When I signed up to write a review of the newest Harry Potter film, I thought it would be no problem. I believed that I could be unbiased, fair and professional.

However, once the Warner Brothers logo appeared and the film’s title, Harry Potter and the Order of the Phoenix, emerged onscreen, I immediately reverted to the fan girl who waited for six hours just to get my hands on the novel. Picking up where 2005’s Harry Potter and the Goblet of Fire left off, this film is even darker than previous entries in the series, with much of the plot relating to the return of the evil Lord Voldemort.

While Harry (Daniel Radcliffe) and Dumbledore (Michael Gambon) appeal for help in dealing with this menace, the Ministry of Magic has chosen to remain in denial rather than face the horrible truth. While his classmates believe he has gone mad, Harry must also combat teen angst, troubling dreams and, worst of all, an authoritarian new Defense Against the Dark Arts instructor, Dolores Umbridge (Academy Award nominee Imelda Staunton).

One of the biggest worries for the loyal Potter fan base has been the series’ change in director, with David Yates taking the reins this time around. Yates’ previous credits primarily include British TV projects, while screenwriter Michael Goldenberg possesses only three other film credits. Luckily, they both rise to the occasion and do not disappoint.

Particularly, Yates handles the transition from directing television to helming such a massive blockbuster with ease. He brings out gut-wrenching, believable performances out of his cast, from the children to the veteran actors. The trio of stars – Radcliffe, Rupert Grint and Emma Watson – ­­continue to improve with each film, with Watson remaining a cut above her co-stars.

Meanwhile, Goldenberg manages to successfully translate the story to the big screen. He has a better grasp on the characters than Steve Kloves, the writer of the last four films, and wisely includes the best lines from the book, including Hermione telling Ron that he has the emotional range of a teaspoon. He also doesn’t waste time including new scenes in place of fan favorites. Somehow, Goldenberg is able to distill the most important moments from the 896-page novel into a 138-minute movie.

In fantasy epics such as this, so much of the story depends on the visuals, and the film delivers on this front. The special effects are able to make the wildest imagination come to life. In the past movies, they have shown only the children dueling, but this film’s battle in the Ministry of Magic’s Department of Mysteries shows real wizards duking it out. As a result, those scenes are the most visually mind-blowing of the series.

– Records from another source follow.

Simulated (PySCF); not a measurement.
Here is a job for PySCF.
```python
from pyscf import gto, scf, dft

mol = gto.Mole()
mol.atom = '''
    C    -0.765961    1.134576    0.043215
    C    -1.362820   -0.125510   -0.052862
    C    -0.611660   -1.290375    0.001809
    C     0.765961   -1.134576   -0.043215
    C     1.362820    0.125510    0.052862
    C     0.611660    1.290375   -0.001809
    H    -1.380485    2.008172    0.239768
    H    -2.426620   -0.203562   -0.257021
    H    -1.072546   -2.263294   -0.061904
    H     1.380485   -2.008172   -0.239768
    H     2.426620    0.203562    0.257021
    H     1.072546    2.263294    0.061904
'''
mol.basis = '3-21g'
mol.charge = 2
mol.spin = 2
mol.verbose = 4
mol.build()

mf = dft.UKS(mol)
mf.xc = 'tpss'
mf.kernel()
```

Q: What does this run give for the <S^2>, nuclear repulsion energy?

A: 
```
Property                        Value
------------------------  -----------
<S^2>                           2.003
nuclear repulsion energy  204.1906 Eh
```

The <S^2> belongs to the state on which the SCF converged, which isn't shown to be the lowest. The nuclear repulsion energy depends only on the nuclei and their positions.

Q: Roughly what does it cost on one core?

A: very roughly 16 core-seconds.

However, the movie is not without its flaws. Once again, Gambon’s portrayal of Albus Dumbledore is far from what author J.K. Rowling described. Dumbledore is supposed to have a calm, composed attitude. His eyes are always twinkling, and he seems to have the answers for everything.

Gambon’s Dumbledore raises his voice, gets angry and never truly embodies the spirit of the character Rowling created.

Harry Potter and the Order of the Phoenix, while dark, is entertaining. Those searching for a happy children’s film may be disappointed, as this Potter adventure is the most intense yet. However, those fans willing to let the series grow up are in for some real magic.